So your thread was short concise but got a lot done. Dude I got a short attention span and was able to read your story through and through. With all that I found your writing a bit of a trick to read. I am not exactly sure how to elaborate on this just something about your syntax that really threw me off. I think it may be something to do with your fluctuation between second and third person perspective. First person perspective being from your point of view saying things like "I and my". Third person being from the outside looking in using "he she and they". The second person perspective comes from the narrator who is not the author nor the reader. I am not explaining this very well.

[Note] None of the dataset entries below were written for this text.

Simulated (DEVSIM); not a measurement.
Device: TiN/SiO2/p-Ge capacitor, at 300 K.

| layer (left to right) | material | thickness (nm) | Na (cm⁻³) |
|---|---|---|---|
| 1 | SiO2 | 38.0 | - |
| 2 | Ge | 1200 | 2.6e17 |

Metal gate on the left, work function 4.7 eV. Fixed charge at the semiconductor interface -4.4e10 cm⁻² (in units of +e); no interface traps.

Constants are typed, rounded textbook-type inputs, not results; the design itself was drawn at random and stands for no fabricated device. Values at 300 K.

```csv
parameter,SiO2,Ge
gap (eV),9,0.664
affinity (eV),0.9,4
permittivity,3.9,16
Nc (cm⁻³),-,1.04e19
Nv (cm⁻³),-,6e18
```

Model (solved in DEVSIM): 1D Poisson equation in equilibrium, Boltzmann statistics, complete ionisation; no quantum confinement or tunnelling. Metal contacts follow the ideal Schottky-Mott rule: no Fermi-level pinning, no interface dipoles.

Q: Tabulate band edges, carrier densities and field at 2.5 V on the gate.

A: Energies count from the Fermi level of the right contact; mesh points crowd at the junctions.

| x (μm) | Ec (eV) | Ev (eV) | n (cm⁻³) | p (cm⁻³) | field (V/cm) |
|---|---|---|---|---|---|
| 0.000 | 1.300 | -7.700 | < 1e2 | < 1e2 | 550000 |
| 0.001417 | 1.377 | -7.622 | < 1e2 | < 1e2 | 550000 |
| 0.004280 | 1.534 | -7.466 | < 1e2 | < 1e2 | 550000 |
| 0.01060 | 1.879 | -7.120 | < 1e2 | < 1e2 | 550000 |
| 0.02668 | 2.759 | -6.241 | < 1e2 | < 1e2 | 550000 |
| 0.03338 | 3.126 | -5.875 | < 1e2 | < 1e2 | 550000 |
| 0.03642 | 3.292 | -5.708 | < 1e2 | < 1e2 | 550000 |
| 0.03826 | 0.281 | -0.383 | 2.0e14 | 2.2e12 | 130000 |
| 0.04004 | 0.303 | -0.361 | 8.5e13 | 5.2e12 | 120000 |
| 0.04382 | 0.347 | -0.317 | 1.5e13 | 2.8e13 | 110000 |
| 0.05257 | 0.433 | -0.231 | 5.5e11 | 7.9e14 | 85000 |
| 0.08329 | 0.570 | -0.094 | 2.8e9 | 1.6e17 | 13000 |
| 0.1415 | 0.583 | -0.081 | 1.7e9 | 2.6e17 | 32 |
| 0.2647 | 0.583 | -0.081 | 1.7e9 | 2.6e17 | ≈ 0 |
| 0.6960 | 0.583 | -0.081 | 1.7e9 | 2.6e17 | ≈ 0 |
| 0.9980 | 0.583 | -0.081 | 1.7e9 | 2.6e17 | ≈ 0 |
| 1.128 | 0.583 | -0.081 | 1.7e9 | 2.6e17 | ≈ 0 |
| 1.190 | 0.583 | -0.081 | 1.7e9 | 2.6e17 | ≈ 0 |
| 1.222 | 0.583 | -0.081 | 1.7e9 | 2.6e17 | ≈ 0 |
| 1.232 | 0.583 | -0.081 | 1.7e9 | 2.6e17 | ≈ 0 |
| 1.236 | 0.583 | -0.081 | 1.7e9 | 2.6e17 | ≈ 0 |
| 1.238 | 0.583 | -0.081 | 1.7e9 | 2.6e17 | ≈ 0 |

I got your story which was an incredibly interesting read though. I find that the situation that Oykot (not an easy name to pronounce at all...kind of spiky) was in was described well enough to make it feel wildly harrowing frightening even. The story like I said was short but detailed enough for me to know what is going on and to have an idea of Oykot's reality. All in all it was a good story just kind of jarring to read in parts.

Mari
01-25-17, 08:51 PM
As ya'll know I ain't the best with these sort of things but I'll give it a decent shot.

PLOT
This is a short thread, still it shoves you straight into drama. It's raining, the lands are heavy with sorrow and decay, and there are two people who are separated by prison walls. Lovers? Siblings? We know Oykot is in there for thieving but what did he steal? Was it an artefact or was it food for his family?

This sort of introduction lures the reader in and makes them want to continue. I really enjoy threads that do that. If I am not drawn in by the first or second post, generally I will stop reading. It's important to keep your readers interest, and you've done that well in this thread. Each post gave the right combination of angst, drama, and information to keep the reader wanting more.

Whilst I have no qualms with short threads I do have a slight feeling of frustration as you're sort of left hanging as to what is going to happen between the two. I wanted to know what punishment befell Oykot for talking over the wall, but I never seemed to get that. We are left with him being shackled with the rest of the crew. There were a few holes that should have been filled in this thread rather than waiting for another to fill the gap.

Now looking at the title of the thread, it gives the impression that there are more 'sessions' or parts. You've made mention at the very end of the thread that Gum was on his way to provide aid, despite the situation being utterly hopeless. This makes a good segue into the next thread. (I assume?)

CHARACTER

There wasn't many descriptive factors with the characters, what did Oykot and Naxia look like? How old are they?

When I'm reading I like to visualise the character in my head. I feel that some visual keys are important, but I also like not using too many because you want the reader to put their own twist on it. Like finding that sweet spot in between. When I first read this, by the end of the first post I imagined both to be young children, tiny and scrawny. In the second post you touch more on Oykot's looks, but its mostly describing his lack of food and malnourished body than anything else. I wasn't sure if Oykot was human or not. In the third post I realised they were adult lovers with children. So my impression of them changed completely by the end of the thread. I'd add important details like their age and basic appearance near the start of the post so I don't get that disassociation.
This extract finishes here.